British, Irish premiers press Northern Ireland leaders for deal on IRA, power-sharing

LEEDS CASTLE, England (AP) _ A deal taking shape Friday in negotiations on Northern Ireland's future would require the outlawed Irish Republican Army to resume disarmament and issue a new statement

Thursday, September 16th 2004, 8:39 pm

By: News On 6


LEEDS CASTLE, England (AP) _ A deal taking shape Friday in negotiations on Northern Ireland's future would require the outlawed Irish Republican Army to resume disarmament and issue a new statement that, for the first time, would definitively renounce violence.

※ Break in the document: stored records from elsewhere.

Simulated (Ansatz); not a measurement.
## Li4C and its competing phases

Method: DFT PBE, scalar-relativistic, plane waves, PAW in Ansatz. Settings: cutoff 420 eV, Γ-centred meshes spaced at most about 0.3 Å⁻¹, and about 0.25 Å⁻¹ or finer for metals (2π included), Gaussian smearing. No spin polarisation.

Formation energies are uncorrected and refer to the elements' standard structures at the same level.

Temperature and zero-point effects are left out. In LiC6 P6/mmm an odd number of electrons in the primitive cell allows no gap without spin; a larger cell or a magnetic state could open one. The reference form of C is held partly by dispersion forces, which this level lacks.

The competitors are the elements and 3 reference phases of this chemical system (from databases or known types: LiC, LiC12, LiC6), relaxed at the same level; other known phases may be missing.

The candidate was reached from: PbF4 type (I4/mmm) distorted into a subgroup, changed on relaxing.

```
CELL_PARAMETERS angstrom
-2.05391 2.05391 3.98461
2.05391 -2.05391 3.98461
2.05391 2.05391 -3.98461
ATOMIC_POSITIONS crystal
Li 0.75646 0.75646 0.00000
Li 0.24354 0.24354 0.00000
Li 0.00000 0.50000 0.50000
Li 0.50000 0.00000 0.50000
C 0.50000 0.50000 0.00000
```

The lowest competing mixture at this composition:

In return, however, the IRA-linked Sinn Fein party is demanding an ironclad commitment up front from the Democratic Unionists, the major British Protestant party, to form and sustain a joint administration.

All sides reported progress on day two of the talks, which are being led by the prime ministers of Britain and Ireland, Tony Blair and Bertie Ahern. Both premiers insist this will be their last major push to revive a Roman Catholic-Protestant administration in the British territory, the central goal of Northern Ireland's Good Friday accord of 1998.

The Democratic Unionists, who still refuse to talk face-to-face with Sinn Fein leaders, publicly insist they will reserve their position until they can actually confirm the scale of IRA disarmament and weigh the IRA's words.

The negotiations, which began Thursday at this magnificent 12th-century castle southeast of London, are supposed to end Saturday _ in no small part because Democratic Unionist leader Ian Paisley, an evangelist and leader of his own stridently anti-Catholic church, shuns politics on Sundays.

Raising the sense of an imminent deadline, Blair's official spokesman said Thursday night the premiers would not devote such concentrated time to the Northern Ireland morass again.

``We are not coming back to another session like this. You can't keep putting off the point of decision,'' he said.

At midday Friday, the spokesman said the negotiators were making progress, but he said it was not yet possible to determine whether a deal would happen.

``Going on the optimism-pessimism roller coaster just makes you dizzy. Let's just wait and see,'' he said.

A moderate-led administration suffered several breakdowns and ultimately collapsed in October 2002 over the IRA's refusal to disarm fully and its alleged involvement in a range of threatening activities, including preparing for a potential breakdown of its 1997 cease-fire.

The political confrontation hardened the attitudes of Northern Ireland voters, who in November made the extreme poles of opinion _ the Democratic Unionists and Gerry Adams' Sinn Fein _ the two biggest parties in the Northern Ireland legislature.

Those two parties, rather than the moderates, now wield the power to form or block the next administration.

The first task facing the 108-member legislature would be to elect leaders of the next power-sharing Cabinet. But Britain has not allowed the legislature to convene, knowing the attempted election of leaders would fail and trigger the body's speedy dissolution.

Moderate Catholic leader Mark Durkan, whose Social Democratic and Labour Party inspired the peace process by being the first to negotiate directly with Sinn Fein, said he shared the two governments' frustration with both Sinn Fein and the Democratic Unionists.

Durkan said negotiations so far had ``usefully narrowed down'' the issues still causing arguments, but he described the atmosphere as ``jaundiced. We've been through so many talks processes. This is the umpteenth time we've been dealing with some of these issues.''

Several negotiators, speaking on condition of anonymity, say the British and Irish governments may present a take-it-or-leave-it plan directly to Northern Ireland's people if Sinn Fein or the Democratic Unionists walk away from Leeds Castle without agreement.

This scenario involves convening the legislature in January, by which time the IRA would have made its moves and the Democratic Unionists would have faced internal pressure to accept them.